Partner Spotlight: Heading Home
“Solar Means Opportunity” - Putting Principles into Practice
by Shruti Gupta, Investor Development Associate
It is difficult to conceptualize the sheer scale of homelessness in the United States. In Massachusetts alone, nearly 18,000 people experience homelessness on any given day. An unprecedented statistic came to light in January 2020: more single adults were living outside than in shelters. Department of Housing and Urban Development (HUD) Secretary Marcia Fudge called the growth of homelessness during 2020 “devastating.”

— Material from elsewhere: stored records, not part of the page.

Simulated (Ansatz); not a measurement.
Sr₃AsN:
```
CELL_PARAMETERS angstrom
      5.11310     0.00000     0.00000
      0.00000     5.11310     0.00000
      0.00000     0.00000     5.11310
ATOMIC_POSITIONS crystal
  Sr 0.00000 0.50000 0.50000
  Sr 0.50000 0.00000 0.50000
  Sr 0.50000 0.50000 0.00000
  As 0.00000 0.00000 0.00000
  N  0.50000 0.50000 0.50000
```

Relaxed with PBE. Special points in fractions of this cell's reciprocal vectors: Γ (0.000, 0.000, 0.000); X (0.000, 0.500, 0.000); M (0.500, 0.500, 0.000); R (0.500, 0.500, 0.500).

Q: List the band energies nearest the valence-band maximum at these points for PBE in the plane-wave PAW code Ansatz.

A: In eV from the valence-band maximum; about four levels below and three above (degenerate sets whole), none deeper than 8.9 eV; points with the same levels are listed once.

Heading Home is working to change that.
Founded in 1974, Heading Home serves homeless and formerly homeless individuals and families in the Greater Boston area by providing emergency shelter, transitional housing, permanent housing, and supportive services. Heading Home’s mission is not just to eradicate homelessness in the Greater Boston area, but also to empower their clients by giving them all of the necessary resources and community based tools to sustain their housing long term.
One of Heading Home's projects with Sunwealth is a 362 kW community solar project that will provide participants with an estimated $160,597 in savings over the project life.
How It Works
1. Unifirst, one of the largest uniform manufacturing companies in North America, will host the solar project at their storage site in Woburn, MA.
2. Longmeadow, MA-based developer Green Earth Energy Photovoltaic will design, build and maintain the project.
3. Sunwealth will develop, finance, manage and operate the solar project.
4. Heading Home and income-eligible residents of Greater Boston will purchase clean energy credits from the project through a Low-Income Community Shared Solar (LICSS) agreement at a discount of 25%, applied to their regular energy bills.
A Multidimensional Partnership
Heading Home’s Chief Financial Officer Kris Dougert and Chief Development Officer Suzanne Picher described the partnership between Sunwealth and Heading Home as a multidimensional: creating financial, environmental and educational opportunities.
First and foremost, the nonprofit organization benefits from the energy savings. Heading Home applies these energy savings to their housing and shelter buildings, which in turn means the organization can direct its valuable resources to serving its clients. According to Dougert, “Over the course of the project lifetime, the savings are transformational.”
Second, Picher points out, the partnership allows Heading Home to access clean energy and its benefits — doing right by the environment while also doing what’s right for the organization.
Picher says the partnership also provides a two-way education opportunity between both organizations: providing Heading Home with an opportunity to learn more about clean energy, while providing Sunwealth with insight about the housing advocacy ecosystem and how to ensure the Commonwealth’s most vulnerable residents have access to clean energy’s economic and environmental benefits. Learning from one another and working in partnership are critical in addressing the unique challenges that lie at the intersection of housing and environmental justice issues.
Using Community Solar to Realize Collective Impact
To Heading Home, community solar provides a vehicle to realize collective impact. Picher describes housing as the epicenter of a bigger ecosystem that includes solar as a connection point. Not only does clean energy help the organization tackle multiple social impact-related goals simultaneously in a tangible, connected way, it also builds a sense of community through partnerships and shared value systems.
“We’re an organization [that] believes in breaking cycles of intergenerational poverty, providing a pathway toward a better future for all people, and we know Sunwealth shares that same core value,” Picher said. “Actually being able to activate on that held belief is invaluable.”
Putting Principles into Practice
One of the reasons that it is so difficult to conceptualize the homelessness crisis is because too many times, unhoused populations are rendered invisible through “out of sight, out of mind” policies. From hostile architecture to bulldozing encampments, many initiatives criminalize homelessness by making it illegal for people to eat, sleep, sit or even stand in public places.
In a just clean energy transition, marginalized and vulnerable populations are not just seen, but also served. Sunwealth is proud to partner with organizations like Heading Home that create pathways out of homelessness and strengthen our affordable housing ecosystem. As we work to build a better and more inclusive clean energy future, partners like Heading Home help us translate principles around racial and economic justice into practice.
Shruti Gupta is an Investor Development Associate at Sunwealth. She is passionate about environmental justice and equitable access to clean energy. Outside of Sunwealth, Shruti can be found gardening or looking for a good spot to hammock.